3. As required by the Companies (Auditors Report) Order, 2003
("CARO") issued by the Central Government of India in terms of Section
227(4A) of the Companies Act, 1956, we enclose in the Annexure a
statement on the matters specified in paragraphs 4 and 5 of the said
Order.
4. Further to our comments in the Annexure referred to in paragraph 3
above, we report as follows:
(a) we have obtained all the information and explanations which to the
best of our knowledge and belief were necessary for the purposes of our
audit;
(b) in our opinion, proper books of account as required by law have
been kept by the Company so far as it appears from our examination of
those books;
(c) the Balance Sheet, the Profit and Loss Account and the Cash Flow
Statement dealt with by this report are in agreement with the books of
account;
(d) in our opinion, the Balance Sheet, the Profit and Loss Account and
the Cash Flow Statement dealt with by this report are in compliance
with the Accounting Standards referred to in Section 211(3C) of the
Companies Act, 1956;
(e) in our opinion and to the best of our information and according to
the explanations given to us, the said accounts give the information
required by the Companies Act, 1956, in the manner so required and give
a true and fair view in conformity with the accounting principles
generally accepted in India:
(i) in the case of the Balance Sheet, of the state of affairs of the
Company as at March 31, 2011;
(ii) in the case of the Profit and Loss Account, of the profit of the
Company for the year ended on that date; and
(iii) in the case of the Cash Flow Statement, of the cash flows of the
Company for the year ended on that date.
5. On the basis of the written representations received from the
Directors, taken on record by the Board of Directors, none of the
Directors is disqualified as on March 31, 2011 from being appointed as
a director in terms of Section 274(1)(g) of the Companies Act, 1956.
ANNEXURE TO THE AUDITORS REPORT (Referred to in paragraph 3 of our
report of even date)
1. Having regard to the nature of the Companys business / activities
/ result for the year, clause (xiii) of paragraph 4 of CARO is not
applicable to the Company.
2. In respect of its fixed assets:
(a) The Company has maintained proper records showing full particulars,
including quantitative details and situation of fixed assets.
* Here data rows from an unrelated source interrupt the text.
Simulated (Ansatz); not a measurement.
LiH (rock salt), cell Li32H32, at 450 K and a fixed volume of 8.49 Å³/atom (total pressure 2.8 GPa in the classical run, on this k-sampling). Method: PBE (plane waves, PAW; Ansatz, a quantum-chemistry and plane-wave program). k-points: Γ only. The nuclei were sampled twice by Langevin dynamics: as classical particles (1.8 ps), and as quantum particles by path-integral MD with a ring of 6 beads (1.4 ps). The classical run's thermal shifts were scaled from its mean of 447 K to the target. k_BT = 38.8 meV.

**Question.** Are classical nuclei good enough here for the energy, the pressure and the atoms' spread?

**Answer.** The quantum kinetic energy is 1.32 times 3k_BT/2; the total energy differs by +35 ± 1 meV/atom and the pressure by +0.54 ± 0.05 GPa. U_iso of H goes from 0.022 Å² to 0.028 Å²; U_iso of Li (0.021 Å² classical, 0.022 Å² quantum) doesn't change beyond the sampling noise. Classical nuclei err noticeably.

(b) The fixed assets were physically verified during the year by the
Management in accordance with a regular programme of verification
which, in our opinion, provides for physical verification of the fixed
assets at reasonable intervals. According to the information and
explanation given to us, no material discrepancies were noticed on such
verification.
(c) The fixed assets disposed off during the year, in our opinion, do
not constitute a substantial part of the fixed assets of the Company.
3. In respect of its inventory:
(a) As explained to us, the inventories were physically verified during
the year by the Management at reasonable intervals.
(b) In our opinion and according to the information and explanation
given to us, the procedures of physical verification of inventories
followed by the Management were reasonable and adequate in relation to
the size of the Company and the nature of its business.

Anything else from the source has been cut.